Saturday, July 26, 2014

Threads of Memory 7: Oberlin Star for the Oberlin Rescuers

Block # 7: Oberlin Star for the Oberlin Rescuers by Jean Stanclift

The patterns were free online for two years but now I am offering them for sale in two formats
at my Etsy shop. Buy a PDF or a Paper Pattern through the mail here:



Twenty of the Oberlin Rescuers (also called the Oberlin/Wellington Rescuers.)
Oberlin College has extensive information about the topic at their website. See below.

The tale of the Oberlin, Ohio "Rescuers" was told in the newspapers of the day. It began near Oberlin:

"On Monday, Sept. 13, a young man residing two or three miles from town was hired to decoy a colored man from the village, upon the pretence of employing him in labor. As they were riding on the way to the work, as the colored man supposed, about two miles from the village he was seized by three men – one an official from Columbus, the others Kentuckians – and hustled into a carriage. They drove at once to Wadsworth’s Hotel in Wellington. 

From the American Antislavery Almanac, 1839

 "A resident of Oberlin met them on the way and reported in town his suspicions that an arrest had been made. Companies of men, students and citizens, armed and unarmed, at once followed in pursuit and were joined on the way by others.


"A Mob" from the children's periodical The Slave's Friend

 At Wellington they found the hotel already surrounded by crowds of people, while the man-hunters with their victim had taken refuge in the garret and had barricaded the passages. The gathering increased hourly and the excitement grew more intense, until at last the doors themselves gave way before the moral force that was brought to bear upon them, and the poor fugitive walked forth to the crowd who bore him off in triumph. Not a shot was fired, nor a blow struck, nor a bolt broken. It was not possible to resist the demand for the release in the name of the Higher Fugitive Law, backed by such an executive force.---The Oberlin Evangelist, September 29, 1858


The "Higher Fugitive Law" was the principle that the nation's Fugitive Slave Law was trumped by antislavery's moral law. 
Oberlin in 1874

Oberlin was such a hotbed of antislavery that the Kentuckians hoping to retrieve 17-year-old runaway John Price realized they had to trick him out of town before they could kidnap him. They took Price to nearby Wellington, but soon over a hundred protesters from Oberlin and Wellington demanded his release.

Wadsworth's Hotel in Wellington

The Rescuers managed to free Price without bloodshed, return him to Oberlin and send him on to freedom in Canada. Thirty-seven of the lawbreakers who rescued him were indicted and jailed. Only two went to trial. 

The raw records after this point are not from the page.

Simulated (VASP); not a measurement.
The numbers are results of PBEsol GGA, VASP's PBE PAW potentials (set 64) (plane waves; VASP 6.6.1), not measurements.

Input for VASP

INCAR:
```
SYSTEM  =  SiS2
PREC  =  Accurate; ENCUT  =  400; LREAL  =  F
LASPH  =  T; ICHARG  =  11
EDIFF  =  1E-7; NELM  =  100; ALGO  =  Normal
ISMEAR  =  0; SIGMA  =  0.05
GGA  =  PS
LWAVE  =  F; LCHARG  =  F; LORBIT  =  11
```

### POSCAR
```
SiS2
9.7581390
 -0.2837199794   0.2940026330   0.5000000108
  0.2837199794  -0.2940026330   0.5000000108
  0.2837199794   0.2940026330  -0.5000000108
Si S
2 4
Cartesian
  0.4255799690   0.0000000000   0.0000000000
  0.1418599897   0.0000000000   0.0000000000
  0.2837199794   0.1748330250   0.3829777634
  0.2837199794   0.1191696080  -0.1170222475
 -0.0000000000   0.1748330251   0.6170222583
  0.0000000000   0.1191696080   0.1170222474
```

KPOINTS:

The two rescuers in front holding their hats are
Simeon Bushnell and Charles Langston, who served short sentences.

Charles Langston later moved to my home town Lawrence, Kansas, with his wife Mary Sheridan Langston.
Mary married twice, both husbands Oberlin Rescuers.
Read more about the Langstons and their grandson Langston Hughes here.

Ohio Star and Wanderer's Path

Oberlin Star is a new block combining an old-fashioned Ohio Star with the easy-to-piece curve popular in end-of-the-nineteenth-century designs called Drunkard's Path or Wanderer's Path in the Wilderness. The block honors the town and the college that offered education and hope to African-Americans.

Oberlin College, 1860

  
Oberlin Star for the Oberlin Rescuers by Becky Brown

Dustin's version in Civil War Jubilee prints

What We Can Learn About the Underground Railroad from the Langston's Story
When the stories of the Underground Railroad were recalled at the end of the nineteenth century, American memory tended to view the heroes primarily as white. Charles and Mary Langston's story emphasizes the free-black community's commitment to freedom, how they both broke the law and used the law to assist slaves. A dozen of the indicted Rescuers were free blacks.
  
Oberlin Star
48" x 48"

 Make a Quilt a Month
The Oberlin Star block could represent the North Star on a cloudy night. To emphasize that look create a small quilt with a starry sky by alternating 5 Oberlin Star blocks with 4 plain dark blue squares cut to 12 1/2" x 12 1/2". Border with a 2" finished inner border of dark blue to highlight the blocks and then a 4" finished outer border of medium blue to create a square quilt finishing to 48" x 48".

Read newspaper accounts at Oberlin College website here:

Read a history of the town and its role in the Underground Railroad movement.
Nat Brandt, The Town That Started the Civil War. Syracuse, NY: Syracuse University Press, 1990.

Dustin's ticking version, curves and all.


10 comments:

Anonymous said...

The template for Oberlien star is not visible

Anonymous said...

Just showed up!

susan said...

i cannot get the template the right size for the life of me. very frustrated. any one else have a hint as to how to print this. I copied into word and adjusted the margins to none and printed at 100% to no avail. my templates are too large by 1/8 inch

Suzanne A said...

Becky Brown has outdone herself, such a different looking & fascinating block!

Barbara Brackman said...

Susan---print the templates at 90%.If not right try 95%.

Quilteuse Forever said...

This block is outstanding.
As a French I did not know much about slave fugitives until the story about the quilts supposed to help them on the Underground Railway.
I also enjoyed to read "The last Runaway" from Tracy Chevalier : it takes place in Oberlin and it is also about quilting!

Frederick Nunley said...

Great story and a very challenging block I want to try especially after seeing Dustin's ticking version.

quiltverslaafd said...

Every month I look forward to a new block what a brilliant block this month.
My blocks I make of scraps are not bigger dan 6 inch of each block I make there one so that it becomes a sampler.

Barb said...

I copied and pasted the image into a blank document, then increased the size of the image until the width was 8.5 (height is 10.97) and the pattern printed out correctly.

Anonymous said...

I am not a computer literate, so I have trouble with the directions. My I.T. husband read the directions, and said that the term used were not correct.The use of the term " file" is wrong, and the direction of "open a word or JPEG file" is not the preferred language. It was Greek to me! Step by step directions on using the correct computer keystrokes would be helpful.